Ms. Brown's knee-jerk support of the president recalls to mind something Lutheran sociologist Peter Berger wrote over a decade ago: "One of the easiest empirical procedures to determine very clearly what the agenda of the new class is at any given moment is to look up the latest pronouncements of the National Council of Churches."

The "New Class," as Mr. Berger and other sociologists have defined it, is a new social elite in American culture. As liberals try to bring back the old rhetoric of class warfare, of haves vs. have-nots, this New Class theory sheds a different light on the culture wars.

Mr. Berger outlined this view in a 1981 article in Christian Century. The culture war, he wrote, is largely "a struggle between two elites. On the one side is the old elite of business enterprise, on the other side a new elite composed of those whose livelihood derives from the manipulation of symbols-intellectuals, educators, media people, members of the 'helping professions,' and a miscellany of planners and bureaucrats."
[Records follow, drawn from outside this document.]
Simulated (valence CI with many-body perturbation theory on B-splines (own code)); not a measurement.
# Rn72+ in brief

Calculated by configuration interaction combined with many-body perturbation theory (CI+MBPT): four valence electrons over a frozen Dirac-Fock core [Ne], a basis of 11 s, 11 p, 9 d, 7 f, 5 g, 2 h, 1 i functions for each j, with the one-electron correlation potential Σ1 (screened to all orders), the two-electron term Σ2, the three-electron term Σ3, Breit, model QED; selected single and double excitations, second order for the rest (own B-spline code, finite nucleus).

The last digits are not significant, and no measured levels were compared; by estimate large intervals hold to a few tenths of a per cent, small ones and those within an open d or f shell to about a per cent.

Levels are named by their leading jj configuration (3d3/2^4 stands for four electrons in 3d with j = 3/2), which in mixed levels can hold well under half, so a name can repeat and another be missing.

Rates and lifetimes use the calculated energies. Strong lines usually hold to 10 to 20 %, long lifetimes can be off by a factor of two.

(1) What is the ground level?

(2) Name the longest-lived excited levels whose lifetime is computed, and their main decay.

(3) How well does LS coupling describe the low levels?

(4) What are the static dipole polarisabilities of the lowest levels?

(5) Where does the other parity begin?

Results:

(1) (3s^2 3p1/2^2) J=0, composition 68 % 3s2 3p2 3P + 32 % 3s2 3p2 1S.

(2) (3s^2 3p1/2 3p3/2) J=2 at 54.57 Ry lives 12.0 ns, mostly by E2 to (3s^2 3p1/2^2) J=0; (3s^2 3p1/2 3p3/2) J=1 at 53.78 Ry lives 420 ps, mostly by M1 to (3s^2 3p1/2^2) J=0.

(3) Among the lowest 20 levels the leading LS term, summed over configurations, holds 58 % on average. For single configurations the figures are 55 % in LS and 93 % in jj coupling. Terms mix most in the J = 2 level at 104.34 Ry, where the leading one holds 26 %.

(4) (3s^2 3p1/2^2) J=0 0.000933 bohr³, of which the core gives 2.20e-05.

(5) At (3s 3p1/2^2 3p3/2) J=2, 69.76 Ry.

Both business owners and blue-collar workers make their living from tangible products. Those who own the businesses and those who work in those businesses may have different economic and political interests. For years, business interests, large and small, primarily favored the Republican Party; union members, blue-collar workers, and farmers primarily favored Democrats.

But even as the business class and the working class may have had competing economic interests, they often shared the most fundamental cultural values. They went to the same churches. In the agricultural South, the "yellow-dog Democrats" (from the avowed commitment to vote for a yellow dog, as long as he wasn't a Republican) clamored for liberal economic policies, but no one was more conservative culturally than they.

But the information class has different values entirely. The old property and manufacturing classes valued stability and honored traditions; the New Class, trading in information, prospers from "new ideas" and rapid change.

During the 1960s and 1970s, the glory years of the welfare state, New Class social engineers and "helping professionals"-with vested interests in big-government activism-took over politically. The New Class bastions of academia and the public-education establishment grew in clout. With the boom in "information technology," the ascendancy of the news media, Hollywood, and the computer mavens put the New Class at the top of America's pecking order.

This New Class, like other social classes, has its own class markers, symbols that establish class solidarity. Among them, said Mr. Berger, is belief in abortion, feminism, and environmentalism. "A young instructor applying for a job in an elite university is well advised to hide 'unsound' views such as political allegiance to the right wing of the Republican party (perhaps even to the left wing), opposition to abortion or to other causes of the feminist movement, or a strong commitment to the virtues of the corporation." Today, I would suggest that a definitive class marker is the moral acceptance of homosexuality.

Mr. Berger concluded his 1981 piece by remarking that "the current class struggle is between the new knowledge class and the old business class." Almost two decades later, the information economy has flourished in wealth production to the point that the New Class has taken over large sections of the business world. The New Class has already taken over the Democratic party and is making major inroads among the Republicans.

The point is, political and moral beliefs are often formed not so much by rational analysis as by peer pressure. Adults, no less than teenagers and possibly more, want to be popular and crave social acceptance with the "in crowd."

Surveys have shown that a majority of college professors do not go along with all of the multiculturalism and gender feminism that have accomplished a coup d'etat in higher education. But these skeptics are largely cowed into submission, embarrassed to say what they really believe in front of their colleagues in the faculty lounge. It is literally hard for a professor or a teacher or a journalist or a social worker, before their colleagues, to just say, "No, I don't believe in that," when it comes to feminism, multiculturalism, or sexual license.

As Mr. Berger pointed out, church workers belong to the class of "symbol manipulators" and "the helping professions." The mainline denominations, which constitute the National Council of Churches, have long embraced the values of the New Class. Some evangelicals, I fear, now are becoming more mainline, and those who crave social acceptance feel the pressure to ape the status markers of the New Class.

Thoughtful people will base their philosophies on what they believe is true, rather than their social aspirations. Christians will need to consciously resist these class pressures; we need to shape our thinking according to Scripture rather than the social pressures of "the world."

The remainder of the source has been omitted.